A Closer Look
The Enzotech Ultra-X features a solid copper base, four heat pipes and a large aluminum fin array cooled by a powerful 120mm fan. The Ultra-X exhibits excellent build quality and finish. Enzotech certainly knows how to make a good first impression.
Many current motherboard designs rely on air from the CPU heatsink fan to cool components in the main processor area. These may include the NB controller, voltage regulator modules (VRMs), and passive coolers dissipating heat from other components on the motherboard connected via heat pipes. The Asus P5N32-SLI Deluxe motherboard I use for testing is a perfect example.
Without proper cooling these motherboard components will overheat, which can lead to system instability or failure. Several of the popular high-performance CPU coolers on the market today use a tower-style design with one or more fans mounted on the side blowing air thru the heatsink, instead of down over the CPU area. This configuration can work very well for cooling the CPU, especially if the warm air exiting the CPU cooler is exhausted out the back of the enclosure via a rear case fan or power supply with a bottom intake fan. But the tower-style coolers do little to cool all the components down at the board level. And even if special cooling fans are provided by the motherboard manufacturer (to provide the needed airflow when using a CPU waterblock), the tower-style coolers are typically so big they prevent the auxiliary fans from being mounted.
The Ultra-X comes with a pre-installed 120mm Delta fan (AFB1212H-F00), which is rated for up to 82.7 CFM and 38.5 dBA at 2,500 rpm when operating at 12V. This is a seven bladed, high speed fan that uses dual ball bearings. It also incorporates an rpm sensor so you can monitor the CPU fan speed in software. (Note: the rpm signal gets weak at low voltage, so it may be erratic or not work at all, at low speed.)

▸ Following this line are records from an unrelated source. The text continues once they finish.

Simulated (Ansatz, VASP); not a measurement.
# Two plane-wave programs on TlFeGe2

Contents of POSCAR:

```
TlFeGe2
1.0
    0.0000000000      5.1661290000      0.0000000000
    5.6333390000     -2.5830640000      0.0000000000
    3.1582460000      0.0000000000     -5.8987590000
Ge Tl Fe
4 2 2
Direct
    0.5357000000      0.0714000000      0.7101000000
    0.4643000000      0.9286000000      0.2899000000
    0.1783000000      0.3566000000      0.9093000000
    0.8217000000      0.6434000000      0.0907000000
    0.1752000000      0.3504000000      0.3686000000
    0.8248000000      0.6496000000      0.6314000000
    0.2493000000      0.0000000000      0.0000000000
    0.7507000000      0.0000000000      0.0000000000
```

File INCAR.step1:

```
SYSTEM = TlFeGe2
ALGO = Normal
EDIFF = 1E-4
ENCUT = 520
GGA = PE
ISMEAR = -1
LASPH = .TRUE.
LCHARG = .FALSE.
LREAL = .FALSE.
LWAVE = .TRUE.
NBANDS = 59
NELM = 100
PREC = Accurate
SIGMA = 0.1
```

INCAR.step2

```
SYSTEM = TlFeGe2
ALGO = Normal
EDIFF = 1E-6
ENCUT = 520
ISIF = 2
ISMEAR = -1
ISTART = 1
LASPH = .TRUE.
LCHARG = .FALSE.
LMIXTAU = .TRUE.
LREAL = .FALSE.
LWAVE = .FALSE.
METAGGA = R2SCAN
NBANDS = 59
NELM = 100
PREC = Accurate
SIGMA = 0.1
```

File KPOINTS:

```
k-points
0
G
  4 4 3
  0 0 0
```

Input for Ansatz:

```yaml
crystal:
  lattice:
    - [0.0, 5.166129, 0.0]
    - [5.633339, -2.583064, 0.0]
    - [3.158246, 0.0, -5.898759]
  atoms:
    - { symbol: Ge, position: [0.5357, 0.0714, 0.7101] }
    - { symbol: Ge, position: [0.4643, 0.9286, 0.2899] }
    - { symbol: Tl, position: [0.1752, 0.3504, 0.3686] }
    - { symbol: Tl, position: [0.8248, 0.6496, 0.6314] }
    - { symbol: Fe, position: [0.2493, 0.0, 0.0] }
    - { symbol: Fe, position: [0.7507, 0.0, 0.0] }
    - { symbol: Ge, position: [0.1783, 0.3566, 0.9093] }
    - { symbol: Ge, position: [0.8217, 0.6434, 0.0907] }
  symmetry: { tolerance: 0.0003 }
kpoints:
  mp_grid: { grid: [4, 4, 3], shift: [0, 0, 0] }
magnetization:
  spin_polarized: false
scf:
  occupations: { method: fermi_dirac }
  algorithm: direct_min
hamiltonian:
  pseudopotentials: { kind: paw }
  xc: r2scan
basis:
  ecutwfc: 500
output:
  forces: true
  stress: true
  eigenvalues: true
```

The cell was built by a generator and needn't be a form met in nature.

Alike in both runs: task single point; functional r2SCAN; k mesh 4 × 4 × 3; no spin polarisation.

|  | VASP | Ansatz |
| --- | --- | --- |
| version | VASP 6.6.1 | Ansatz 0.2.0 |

Enzotech includes a nice chrome wire fan guard that will keep stray wires and fingers from getting caught in the fan blades without restricting airflow.
And to help each end user find the right balance between cooling performance and noise, Enzotech includes a simple fan speed controller (100 ohm potentiometer) mounted in a PCI slot bracket. With the 3-pin fan lead plugged directly into a motherboard fan header the fan gets a full 12 VDC and runs slightly in excess of the rated 2,500 rpm (my review sample reported 2,596 rpm). With the fan speed controller connected, the big Delta fan can be slowed down to a whisper-quiet ~1,000 rpm.